Hacker News new | ask | show | jobs
by IshKebab 503 days ago
I think at least Go and Java have as good backwards compatibility as C++.

Most languages take backwards compatibility very seriously. It was quite a surprise to me when Python broke so much code with the 3.12 release. I think it's the exception.

2 comments

I don't know about go, but java is pathetic. I have 30 years old c++ programs that work just fine.

However, an application that I had written to be backward compatible with java 1.4, 15 years ago, cannot be compiled today. And I had to make major changes to have it run on anything past java 8, ~10 years ago, I believe.

Compared to C++ (or even Erlang), Go is pretty bad.

$DAYJOB got burned badly twice on breaking Go behavioral changes delivered in non-major versions, so management created a group to carefully review Go releases and approve them for use.

All too often, Google's justification for breaking things is "Well, we checked the code in Google, and publicly available on Github, and this change wouldn't affect TOO many people, so we're doing it because it's convenient for us.".

> delivered in non-major versions

Can you clarify these 2 changes please? Cannot recall anything similar

Nope. It has been like five, maybe eight years, so I do not remember. There have been more since then, but after seeing how Google manages the Go project, I pay as little attention to it as I can possibly get away with... so I do not remember any details about them.
> There have been more since then

Doubt, again. Without a minimal proof of mentioned problems continuing dialogue doesn't make sense for me, thanks.

Kek.
As long as you are lucky enough to not have used any stuff dropped in C++14, C++17, C++20 and C++23.
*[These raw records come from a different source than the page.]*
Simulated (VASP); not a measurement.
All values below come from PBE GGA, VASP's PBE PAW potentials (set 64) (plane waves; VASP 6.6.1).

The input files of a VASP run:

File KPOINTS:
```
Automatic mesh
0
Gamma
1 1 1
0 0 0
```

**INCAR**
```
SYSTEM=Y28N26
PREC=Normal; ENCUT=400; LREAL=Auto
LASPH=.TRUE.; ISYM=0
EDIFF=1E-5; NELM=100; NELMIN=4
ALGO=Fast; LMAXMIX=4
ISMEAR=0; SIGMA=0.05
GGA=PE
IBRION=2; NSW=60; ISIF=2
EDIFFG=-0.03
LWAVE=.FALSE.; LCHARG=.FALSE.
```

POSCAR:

Exception especifications, gets, GC, string ABI,...

Java has had shit backwards compatibility for as long as I have had to deal with it. Maybe it's better now, but I have not forgotten the days of "you have to use exactly Java 1.4.15 or this app won't work"... with four different apps that each need their own different version of the JRE or they break. The only thing that finally made Java apps tolerable to support was the rise of app virtualization solutions. Before that, it was a nightmare and Java was justly known as "the devil's software" to everyone who had to support it.
That was probably 1.4.2_15, because 1.4.15 did not exist. What you describe wasn’t a Java source or binary compatibility problem, it was a shipping problem and it did exist in C++ world too (and still exists - sharing runtime dependencies is hard). I remember those days too. Java 5 was released 20 years ago, so you describe some really ancient stuff.

Today we don’t have those limits on HDD space and can simply ship an embedded copy of JRE with the desktop app. In server environments I doubt anyone is reusing JRE between apps at all.

While "Well, just bundle in a copy of the whole-ass JRE" makes packaging Java software easier, it's still true that Java's backwards-compatibility is often really bad.

> ...sharing runtime dependencies [in C or C++] is hard...

Is it? The "foo.so foo.1.so foo.1.2.3.so" mechanism works really well, for libraries whose devs that are capable of failing to ship backwards-incompatible changes in patch versions, and ABI-breaking changes in minor versions.

> Java's backwards-compatibility is often really bad.

“Often” is a huge exaggeration. I always hear about it, but never encountered it myself in 25 years of commercial Java development. It almost feels like some people are doing weird stuff and then blame the technology.

> Is it? The "foo.so foo.1.so foo.1.2.3.so"

Is it “sharing” or having every version of runtime used by at least one app?

> I always hear about it, but never encountered it myself in 25 years of commercial Java development.

Lucky you, I guess?

> Is it “sharing” or having every version of runtime used by at least one app?

I'm not sure what you're asking here? As I'm sure you're aware, software that links against dependent libraries can choose to not care which version it links against, or link against a major, minor, or patch version, depending on how much it does care, and how careful the maintainers of the dependent software are.

So, the number of SOs you end up with depends on how picky your installed software is, and how reasonable the maintainers of the libraries they use are.

> So, the number of SOs you end up with depends on how picky your installed software is, and how reasonable the maintainers of the libraries they use are.

And that is the hard problem, because it’s people problem, not technical one, and it’s platform independent. When some Java app was requiring a specific build of JRE, it wasn’t limitation or requirement of the platform, but rather the choice of developers based on their expectations and level of trust. Windows still dominates desktop space and it’s not uncommon for C++ programs to install or require a specific version of runtime, so you eventually have lots of them installed.